Pre-tax earnings and net profit have surged at Germany's biggest utility as it digested huge losses in the wake Germany's phaseout of nuclear energy. A planned sell-off spree brightens the outlook for 2012.

After posting the first annual loss in company history last year, Germany's E.ON power supplier has announced strong first quarter results, saying pre-tax earnings in the period jumped 8.6 percent to about 3.8 billion euros ($4.98 billion).

Net profit surged about 30 percent compared with the final quarter of 2011, and was expected to come in at around 1.7 billion euros, Germany's biggest utility said, adding that the figures were still provisional.

In 2011, the company, based in Dusseldorf, posted a loss of 2.2 billion euros, suffering the shutdown of two of its reactors ordered by the government in the wake of the Fukushima nuclear disaster in Japan.

E.ON said it was planning to file a complaint with Germany's highest court demanding compensation.

Describing 2011 as a "tough year," E.ON Chief Executive Johannes Teyssen told a news conference in March that the company was "past the worst."

For 2012, the utility gave an upbeat outlook, confirming its forecast of a net profit between 2.3 and 2.7 billion euros.

Disinvestment drive

E.ON also announced it would seek stronger growth in foreign markets and enhance its renewable power business.

In addition, the company appears on the verge of selling off its Open Grid Europe gas distribution subsidiary - a deal which was in the "final phase of completion," Chief Financial Officer Marcus Schenk told the financial newspaper "Börsenzeitung" on Wednesday.

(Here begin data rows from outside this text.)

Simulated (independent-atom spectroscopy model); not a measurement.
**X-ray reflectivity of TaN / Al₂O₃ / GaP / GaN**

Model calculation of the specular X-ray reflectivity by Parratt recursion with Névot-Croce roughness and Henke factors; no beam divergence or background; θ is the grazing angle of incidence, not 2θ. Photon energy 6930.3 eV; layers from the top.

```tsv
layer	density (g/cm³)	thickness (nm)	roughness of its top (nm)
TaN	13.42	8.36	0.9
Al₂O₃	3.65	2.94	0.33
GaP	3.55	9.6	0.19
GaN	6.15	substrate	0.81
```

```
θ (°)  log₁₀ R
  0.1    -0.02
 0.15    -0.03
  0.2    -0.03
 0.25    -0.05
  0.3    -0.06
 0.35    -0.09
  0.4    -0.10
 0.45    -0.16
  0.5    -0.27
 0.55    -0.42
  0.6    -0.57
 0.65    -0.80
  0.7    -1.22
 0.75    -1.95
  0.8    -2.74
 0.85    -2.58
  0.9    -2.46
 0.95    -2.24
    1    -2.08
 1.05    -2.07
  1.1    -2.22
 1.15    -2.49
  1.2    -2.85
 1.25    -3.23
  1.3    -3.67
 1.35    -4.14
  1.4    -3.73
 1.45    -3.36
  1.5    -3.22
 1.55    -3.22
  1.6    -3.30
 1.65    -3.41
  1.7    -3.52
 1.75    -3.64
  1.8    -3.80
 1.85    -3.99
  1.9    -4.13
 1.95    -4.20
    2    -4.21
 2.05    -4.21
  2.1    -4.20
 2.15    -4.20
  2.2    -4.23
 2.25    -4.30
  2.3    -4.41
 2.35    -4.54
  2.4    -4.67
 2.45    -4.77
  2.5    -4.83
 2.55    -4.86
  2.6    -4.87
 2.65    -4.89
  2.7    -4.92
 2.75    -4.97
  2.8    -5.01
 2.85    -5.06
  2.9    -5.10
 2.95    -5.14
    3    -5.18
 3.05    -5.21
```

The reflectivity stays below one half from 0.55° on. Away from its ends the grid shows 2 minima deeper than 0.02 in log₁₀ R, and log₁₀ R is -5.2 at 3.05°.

Furthermore, E.ON recycling subsidiary Energy from Waste, as well as local power supplier E.ON Westfalen Weser were up for grabs in the firm's disinvestment drive aimed at reducing its payroll by 11,000 employees.

Stressing that the utility was still "diversified too much," Schenk said that "in our portfolio you will find a number of assets which do not match our core business."

Therefore, E.ON might be going beyond its envisaged disinvestment volume of 15 billion euros this year, he added.